14. What is the value for the 75th percentile for the Sepal.Lengths?

-> 6.4 cm

#Use individual R functions to get specific statistics
mean(iris$Petal.Length) #Find mean

## [1] 3.758

var(iris$Petal.Length) #Find variance

## [1] 3.116278

sd(iris$Petal.Length) #Find standard deviation

## [1] 1.765298

median(iris$Petal.Length) #Find median

## [1] 4.35

IQR(iris$Petal.Length) #Find interquartile range

## [1] 3.5

15. What is the value of the standard deviation for the petal lengths (round 2 places)?

-> 1.77

16. What does the standard deviation tell us about the petal lengths?

-> the petal lengths differ from the mean on an average of 1.77cm.

#Method A for getting an individual z-score
#Get z-score for an iris flower with a petal length of 1.1 cm by using mean & sd functions to write an expression (1.1-mean)/sd
z_score1.1 <- (1.1-mean(iris$Petal.Length, na.rm = TRUE))/sd(iris$Petal.Length, na.rm = TRUE) #Use x-mean()/sd() (na.rm=TRUE is only necessary if there are missing values, so we could have left it out, because we do not have any)
z_score1.1 #Display z-score

## [1] -1.505695

17. What does this z-score tell us about the flower with a petal length of 1.1 cm?

-> the petal length of 1.1cm is 1.51 standard deviations below the mean.

#Method B for getting an individual z-score
#Get z-score for an iris flower with a petal length of 6.9 cm by saving mean & sd as objects
m <- mean(iris$Petal.Length) #Save mean as object named m
s <- sd(iris$Petal.Length) #Save std dev as object named s
z_score6.9 <- (6.9 - m)/s #Save z-score 
z_score6.9 #Display z-score

## [1] 1.779869

18. What does this z-score tell us about the flower with a petal length of 6.9 cm?

-> the petal length of 6.9cm is 1.78 standard deviations above the mean.

quantile(iris$Petal.Length, probs = c(.25, .5, .75)) #Find the quartiles: Q1, median, and Q3

##  25%  50%  75% 
## 1.60 4.35 5.10

19. Are these the same values we got when we ran the summary() function on petal lengths?

-> yes, they are the same.

quantile(iris$Petal.Length, probs = c(.35, .67, .85, .99)) #Find the 35th, 67th, 85th, and 99th percentiles

##  35%  67%  85%  99% 
## 3.33 4.90 5.60 6.70

20. What does the 5.60 for the 85% tell us about the iris petal lengths?

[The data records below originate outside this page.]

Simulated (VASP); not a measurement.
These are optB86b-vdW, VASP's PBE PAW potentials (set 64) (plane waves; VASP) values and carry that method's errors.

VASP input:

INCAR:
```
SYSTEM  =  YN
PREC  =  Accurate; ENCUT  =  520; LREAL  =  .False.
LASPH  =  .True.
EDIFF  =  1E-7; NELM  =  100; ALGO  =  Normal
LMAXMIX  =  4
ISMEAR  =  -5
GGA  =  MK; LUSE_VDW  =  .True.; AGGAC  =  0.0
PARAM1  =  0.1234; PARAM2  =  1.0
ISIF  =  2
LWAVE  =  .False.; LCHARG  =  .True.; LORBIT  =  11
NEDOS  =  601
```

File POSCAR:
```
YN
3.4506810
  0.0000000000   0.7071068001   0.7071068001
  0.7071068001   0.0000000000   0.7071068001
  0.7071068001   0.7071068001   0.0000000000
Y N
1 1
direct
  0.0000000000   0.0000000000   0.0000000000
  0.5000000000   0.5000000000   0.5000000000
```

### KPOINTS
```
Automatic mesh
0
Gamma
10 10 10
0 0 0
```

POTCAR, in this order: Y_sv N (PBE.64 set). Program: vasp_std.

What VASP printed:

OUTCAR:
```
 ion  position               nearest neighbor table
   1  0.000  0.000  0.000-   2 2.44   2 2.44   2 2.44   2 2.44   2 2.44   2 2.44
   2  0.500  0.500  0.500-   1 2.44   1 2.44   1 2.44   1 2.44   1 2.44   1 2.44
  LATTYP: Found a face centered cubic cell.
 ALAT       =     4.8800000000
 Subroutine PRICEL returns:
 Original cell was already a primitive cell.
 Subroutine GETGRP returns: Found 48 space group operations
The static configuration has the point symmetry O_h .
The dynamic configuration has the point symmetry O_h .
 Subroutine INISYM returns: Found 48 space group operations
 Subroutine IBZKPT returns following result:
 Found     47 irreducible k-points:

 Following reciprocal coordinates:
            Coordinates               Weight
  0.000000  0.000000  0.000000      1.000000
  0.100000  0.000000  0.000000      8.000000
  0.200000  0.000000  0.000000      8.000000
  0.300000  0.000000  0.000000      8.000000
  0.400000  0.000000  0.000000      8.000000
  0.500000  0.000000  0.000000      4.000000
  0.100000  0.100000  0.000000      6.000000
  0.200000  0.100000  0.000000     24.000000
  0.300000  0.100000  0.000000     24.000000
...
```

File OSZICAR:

-> 85% of the iris petal lengths are 5.6 cm or less

#Get a histogram for all of the iris petal lengths
hist(iris$Petal.Length, #Run histogram function on Petal Lengths
     main="Histogram of Iris Petal Lengths",    #Add title
     xlab="Petal Lengths",    #Add x-axis label
     border="thistle4",    #Color of bin outlines
     col="hotpink1",    #Bin colors
     las=1,)    #Position of x-axis numbers

21. What do we notice about this histogram, and why might it look like it does?

-> it is probably because all three species may not have the same length distributions.

#Get Species category names, so we can separate the petal lengths by species
levels(iris$Species)

## [1] "setosa"     "versicolor" "virginica"

#Subset the iris data as a smaller data set with just the petal length and widths of the setosa flowers
setosa <- subset(iris, Species == "setosa", select = c(Petal.Length, Petal.Width))
str(setosa)

## 'data.frame':    50 obs. of  2 variables:
##  $ Petal.Length: num  1.4 1.4 1.3 1.5 1.4 1.7 1.4 1.5 1.4 1.5 ...
##  $ Petal.Width : num  0.2 0.2 0.2 0.2 0.2 0.4 0.3 0.2 0.2 0.1 ...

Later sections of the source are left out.